When I met Surya for the first time at Bangalore airport for an interview I was floored when he mentioned I must have travelled a long way. It was genuine and not said for effect. His expressive eyes reflect care and concern. It's only after I met him that I understood why one of my favourite actresses Jyotika opted for matrimony over fame and fortune. He makes it a point to reply to messages and calls whenever he can, just to keep in touch. He updates you about what he's been up to but never talks ill about others or comments on the fate of his professional rival's films. Little wonder then that his fan following is swelling by the day. He's undergoing an ideal phase in his life. He's currently shooting for Ramu's “Raktha Charithram” in Mumbai but yearns to be with Jo who's due to deliver their second child anytime now. His latest release “Singam” is running to packed houses all over. “The pundits say it'll be my biggest hit,” says the soft-spoken star.

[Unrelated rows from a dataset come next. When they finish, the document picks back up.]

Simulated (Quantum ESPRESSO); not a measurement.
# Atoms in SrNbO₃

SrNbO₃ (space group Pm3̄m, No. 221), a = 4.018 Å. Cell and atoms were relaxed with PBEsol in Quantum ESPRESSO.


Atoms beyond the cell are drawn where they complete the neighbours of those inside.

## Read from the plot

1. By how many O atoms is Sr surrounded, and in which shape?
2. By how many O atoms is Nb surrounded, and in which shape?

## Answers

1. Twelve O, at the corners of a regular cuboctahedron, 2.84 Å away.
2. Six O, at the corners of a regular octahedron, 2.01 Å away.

He will spend time with his family before moving on to Murugadoss's magnum opus titled “7Am Arivu”. “I can't reveal anything, but the script is fascinating,” says Surya. “Singam” is a racy, unapologetic entertainer. A typical Hari film, it showcases the macho side of Surya who plays an upright cop refusing to be cowed down by a powerful goon.

There's nothing new, technically or content wise. What keeps you rooted is the relentless pace at which the film is narrated. Nothing is stretched. The comedy is stale and the songs disappointing but Surya carries the film on his sturdy shoulders reiterating the fact that he's next only to Rajni and Kamal where popularity is concerned. Surya roars as “Singam” while the film currently rules the box-office.

***There's good news for girls who're crazy about Chetan. The failure of the much touted “Suryakanthi” led to a period of introspection before the determined actor accepted a film.

You can never be too careful in the film industry but it doesn't pay to be careless. Chetan is involving himself with scripting and has even penned the dialogues with Charishma Bharadwaj. “It was a revelation how important the spoken word is in a film,” says Chetan. The film is to be directed by Sharath Khadri and produced by Surabhi Talkies. Chetan plays an architect in this film about love, life and the predicament a man undergoes at various stages in life.

Lets hope this venture turns out to be a turning point in Chetan's career. We need a pleasant face to light up our screens.